问题
sample pdf
Sample pdf is a chinese resume, 3 pages, using standard code below
PDDocument document = PDDocument.load(new File(path));
PDFTextStripper stripper = new PDFTextStripper();
text = stripper.getText(document);
Extraction result is like below image, only some words
回答1:
If you run the text extraction code and enable logging, you'll see numerous warnings:
Feb 12, 2019 5:45:58 PM org.apache.pdfbox.pdmodel.font.PDType0Font toUnicode
WARN: No Unicode mapping for CID+5482 (5482) in font GNPVNR+PingFangSC-Semibold
Feb 12, 2019 5:45:58 PM org.apache.pdfbox.pdmodel.font.PDType0Font toUnicode
WARN: No Unicode mapping for CID+1842 (1842) in font GNPVNR+PingFangSC-Semibold
Feb 12, 2019 5:45:58 PM org.apache.pdfbox.pdmodel.font.PDType0Font toUnicode
WARN: No Unicode mapping for CID+7566 (7566) in font GNPVNR+PingFangSC-Semibold
Feb 12, 2019 5:45:58 PM org.apache.pdfbox.pdmodel.font.PDType0Font toUnicode
WARN: No Unicode mapping for CID+1915 (1915) in font GNPVNR+PingFangSC-Semibold
...
Indeed, when inspecting the PDF one sees that there are numerous subsets of PingFangSC styles embedded but each time
- with a ToUnicode map without any entries at all,
- with an Identity-H encoding, and
- with an Adobe-Identity-0 ROS,
i.e. without any information which glyph represents which Unicode code point. Thus, it should not surprise at all that text extraction results are very lacking.
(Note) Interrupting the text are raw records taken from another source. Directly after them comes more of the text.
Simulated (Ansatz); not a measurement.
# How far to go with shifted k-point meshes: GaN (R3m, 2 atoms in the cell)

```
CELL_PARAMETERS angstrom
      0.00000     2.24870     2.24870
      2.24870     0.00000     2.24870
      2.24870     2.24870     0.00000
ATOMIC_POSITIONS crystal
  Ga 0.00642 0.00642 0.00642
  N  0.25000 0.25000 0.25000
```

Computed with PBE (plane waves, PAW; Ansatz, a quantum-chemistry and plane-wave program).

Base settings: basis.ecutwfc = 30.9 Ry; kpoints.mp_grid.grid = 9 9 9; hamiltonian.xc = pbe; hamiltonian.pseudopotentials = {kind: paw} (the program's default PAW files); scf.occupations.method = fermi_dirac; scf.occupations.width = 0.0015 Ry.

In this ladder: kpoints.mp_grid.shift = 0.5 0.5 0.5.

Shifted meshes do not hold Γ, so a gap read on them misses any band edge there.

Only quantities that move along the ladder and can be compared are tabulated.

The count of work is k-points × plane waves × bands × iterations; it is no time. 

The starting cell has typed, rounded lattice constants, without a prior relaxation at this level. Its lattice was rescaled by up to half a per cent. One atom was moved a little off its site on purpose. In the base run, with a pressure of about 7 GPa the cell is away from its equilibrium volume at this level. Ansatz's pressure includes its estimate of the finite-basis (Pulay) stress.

So if you really need to extract the text, ask the source of the PDF to provide a copy which includes the required information. If that is not possible, try OCR.
By the way, a good first check usually is to try and copy&paste the text from Adobe Reader. In the case at hand that also results in mostly missing characters. That usually means that the information required for text extraction according to the PDF specification is missing.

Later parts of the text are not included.